Belcoo Quarry is a 40ha site situated 2km from the town of Belcoo. The site does not currently have a restoration plan for the final end-use. RESTORE provided advice to the operator on key habitats and biodiversity-focussed features which should be targeted with the proposed restoration plan.
Calcareous grassland, standing water
Potential best practice
Natural regeneration and proactively seeking advice from nature conservation NGOs
After RESTORE issued their recommendation on Crievehill Quarry, Acheson & Glover suggested Belcoo Quarry would also have potential to restore to nature conservation. The advice offered by RESTORE will be going into a restoration plan which the operator intends to develop in the coming years.
Opportunities identified by RESTORE
As with Crievehill Quarry, the operator is one of the largest quarry operators in Northern Ireland and RESTORE saw this as an opportunity not only to influence on one site but to leave a legacy for best practice on restoration across the organisation. The site is also a limestone quarry, therefore providing the opportunity to restore large areas to calcareous grassland, a very rare habitat in Northern Ireland with an estimated 936ha remaining.
Why Belcoo Quarry fitted RESTORE objectives:
- The area of land owned accumulates to 40ha
- Help towards creating a restoration plan on a site that did not have one
- Operator owns several quarries, so this provided an opportunity to influence other sites
- The site falls within the Northern Ireland Futurescape
- Operator’s aspirations were already good
- Several nature conservation protected sites nearby.
RESTORE submitted thoughts on restoration design and management.
The quarry currently does not have a physical restoration plan. However, the operator intends to work with a consultant to design one. This will help target habitats and help with the phasing of the restoration, which in time may save money. The drawings will be based around advice by the RESTORE project.
Being under old planning consent, the quarry falls within the Review of Old Minerals Permissions (ROMPs). This means when the Northern Ireland Department of the Environment implement ROMPs, there will be a requirement to have a restoration plan in place.
Our response and suggestions
Following a site visit and meetings with the Operations Manager, RESTORE issued recommendations that could be included in a restoration plan.
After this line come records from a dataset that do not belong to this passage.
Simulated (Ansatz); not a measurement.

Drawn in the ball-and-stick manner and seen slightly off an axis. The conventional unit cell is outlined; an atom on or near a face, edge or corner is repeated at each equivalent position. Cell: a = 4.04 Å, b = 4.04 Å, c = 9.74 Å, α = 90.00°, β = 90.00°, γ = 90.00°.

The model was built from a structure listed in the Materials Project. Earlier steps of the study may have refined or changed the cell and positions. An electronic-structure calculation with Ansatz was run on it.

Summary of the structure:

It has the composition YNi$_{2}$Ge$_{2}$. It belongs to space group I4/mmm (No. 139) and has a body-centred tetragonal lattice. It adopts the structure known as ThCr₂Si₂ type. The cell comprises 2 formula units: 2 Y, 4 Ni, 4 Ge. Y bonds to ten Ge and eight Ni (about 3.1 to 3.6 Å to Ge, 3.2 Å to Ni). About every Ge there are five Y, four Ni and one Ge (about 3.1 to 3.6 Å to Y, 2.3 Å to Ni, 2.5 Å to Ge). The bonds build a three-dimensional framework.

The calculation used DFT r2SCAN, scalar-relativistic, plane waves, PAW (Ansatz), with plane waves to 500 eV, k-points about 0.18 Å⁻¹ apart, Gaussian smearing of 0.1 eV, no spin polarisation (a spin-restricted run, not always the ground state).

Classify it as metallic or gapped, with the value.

How this best practice is transferable
The site demonstrates the potential of being proactive in creating restoration plans without the legal requirement. As the operator is one of the largest in Northern Ireland, it also has the ability to influence others such as competitors. Key features that could be shared are:
- Proactively seeking advice from nature conservation NGOs
- Natural regeneration
- Water body with edge areas optimal for wildlife
- Maintaining areas of bare ground.
Belcoo Quarry was the final site included in the project. This meant there was no opportunity to visit the site in the summer months to assess existing flora and fauna. This could have helped to refine recommendations.